For many of the approximately 100 community people who come in for fellowship and friendship – and a three course meal each Thursday evening, this is their ‘church’. Revive church plant (Melbourne, Australia) has a praise and commitment time each Saturday evening, a bunch of small groups and mid-week church, prayer fellowship every Monday evening, and has just started a school for young people who ‘have been asked to leave all other schools’! ‘These people are our friends,’ I regularly hear volunteers at the Café and Revive say. ‘These are the people that Jesus would be spending time with!’

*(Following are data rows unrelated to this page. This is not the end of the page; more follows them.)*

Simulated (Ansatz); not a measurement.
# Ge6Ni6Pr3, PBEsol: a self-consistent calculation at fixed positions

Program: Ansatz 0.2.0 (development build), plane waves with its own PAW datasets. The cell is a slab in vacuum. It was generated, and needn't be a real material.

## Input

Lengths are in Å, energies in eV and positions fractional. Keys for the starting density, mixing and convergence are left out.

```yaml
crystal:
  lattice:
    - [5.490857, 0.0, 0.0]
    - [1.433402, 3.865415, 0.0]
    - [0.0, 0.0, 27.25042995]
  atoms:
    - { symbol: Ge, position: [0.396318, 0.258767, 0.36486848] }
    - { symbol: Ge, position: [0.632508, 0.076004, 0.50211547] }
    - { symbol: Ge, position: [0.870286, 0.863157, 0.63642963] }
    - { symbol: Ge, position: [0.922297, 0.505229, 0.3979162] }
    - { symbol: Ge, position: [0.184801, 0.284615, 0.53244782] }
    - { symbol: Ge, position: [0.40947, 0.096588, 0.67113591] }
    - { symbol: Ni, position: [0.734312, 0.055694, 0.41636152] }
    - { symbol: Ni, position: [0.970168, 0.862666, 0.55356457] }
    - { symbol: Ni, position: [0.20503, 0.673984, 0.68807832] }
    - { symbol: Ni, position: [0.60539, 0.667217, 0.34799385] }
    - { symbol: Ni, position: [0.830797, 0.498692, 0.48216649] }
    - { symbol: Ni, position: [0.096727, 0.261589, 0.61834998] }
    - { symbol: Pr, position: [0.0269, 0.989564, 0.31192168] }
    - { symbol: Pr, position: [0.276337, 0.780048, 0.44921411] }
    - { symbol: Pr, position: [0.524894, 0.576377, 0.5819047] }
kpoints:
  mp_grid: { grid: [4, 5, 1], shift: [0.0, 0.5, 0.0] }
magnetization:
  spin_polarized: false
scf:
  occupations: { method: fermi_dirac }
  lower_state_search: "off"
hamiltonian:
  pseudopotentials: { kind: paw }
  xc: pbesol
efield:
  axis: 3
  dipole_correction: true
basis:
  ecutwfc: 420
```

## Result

Revive church started as the vision of young adults, many of whom had disconnected from church but wanted to grow spiritually. Through their Bible reading, prayer and reflection, as well as inviting their unchurched friends to worship services – they were increasingly impressed that Jesus wanted them to relate to the hungry and needy. (Matt 25) There was a growing conviction that the gospel must be real – and make a difference in people’s lives, addressing the injustices of society. Having attended an inspirational conference – and after making up some chicken sandwiches, some headed out late one Saturday night to ‘feed the homeless’! Most they approached on the streets were not homeless – and even feared they were about to be assaulted! Then a social worker from the community spoke in their worship service about feeding the broken and addicted. A number went from that worship time to help him at the Dining Room – a community meal for homeless and addicted people, each Tuesday evening.
They now see that this was an important step – connecting with what is already happening in the community, learning from those already serving. ‘We learnt how the community related, what was needed, and we could see something that was working,’ says planter Julie Judd. ‘Out of our involvement in the Dinning Room we identified a need for families with children.’ That is where the idea of Vive Café started. Teams of volunteers have trained in relating to people in poverty and with addictions, and in food handling laws and ‘safe places’ for the vulnerable. Shopping centers, local newspaper offices and commercial restaurants have provided funding and meals – and also widened the team of volunteers from the community.
It is not a soup kitchen – but a meal for fellowship in the community. This is the only church (gathering) that these people know of! In the midst of the noise – chatter, music, kids running and playing, volunteers serving, clothes and food being distributed – there is ‘Peace’!